Why can't we somehow represent it's negation in LTL and go from there? I think maybe because it has (effectively) two existential quantifiers, so negating it does not work. But how do I prove it?
There is a delicate point here, about the semantics of LTL vs CTL.
Given a formula $\psi$ in LTL, we say that it holds in a structure $K$ if every path in $K$ satisfies $\psi$.
In CTL, however, the path quantifiers are built in to the formula.
To make this more precise, you can think of LTL as the fragment of CTL* of the form $A\psi$, where $\psi$ doesn't contain any path quantifiers (i.e., it's in LTL).
Now, you suggest negating your formula, so you obtain $AG\neg p$. This formula is not an LTL formula, due to the quantifier $A$. But it does have an LTL equivalent, namely $G\neg p$.

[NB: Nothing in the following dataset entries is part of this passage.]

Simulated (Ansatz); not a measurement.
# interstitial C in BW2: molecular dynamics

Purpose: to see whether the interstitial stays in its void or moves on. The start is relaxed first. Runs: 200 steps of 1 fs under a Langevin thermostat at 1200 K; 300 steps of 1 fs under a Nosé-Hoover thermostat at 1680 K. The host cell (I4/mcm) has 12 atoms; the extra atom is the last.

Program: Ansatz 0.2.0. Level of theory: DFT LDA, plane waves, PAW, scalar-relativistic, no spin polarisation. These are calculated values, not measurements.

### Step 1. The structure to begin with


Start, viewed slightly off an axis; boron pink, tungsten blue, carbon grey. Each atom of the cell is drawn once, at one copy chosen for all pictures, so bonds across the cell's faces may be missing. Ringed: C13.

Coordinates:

However, if you try to negate back to CTL, the negation of the LTL formula is now $Fp$, but the semantic of LTL means that it is interpreted as $AFp$, whereas you wanted $EFp$.
To sum up, you just cannot express the path quantifier $E$ in LTL.
To prove that the formula $EFp$ does not have an LTL equivalent, consider (towards a contradiction) some equivalent LTL formula $\psi$, and take a structure that has two "branches" -- one with $p$ and one without (e.g., two states with self loops). Since this structure satisfies the $EFp$, then it also satisfies $\psi$, meaning that every computation in it satisfies $\psi$. But now, if you remove one of the branches (the one with $p$), then $\psi$ is still satisfied (since you only removed computations). However, $EFp$ is not satisfies, so $\psi$ is not its equivalent.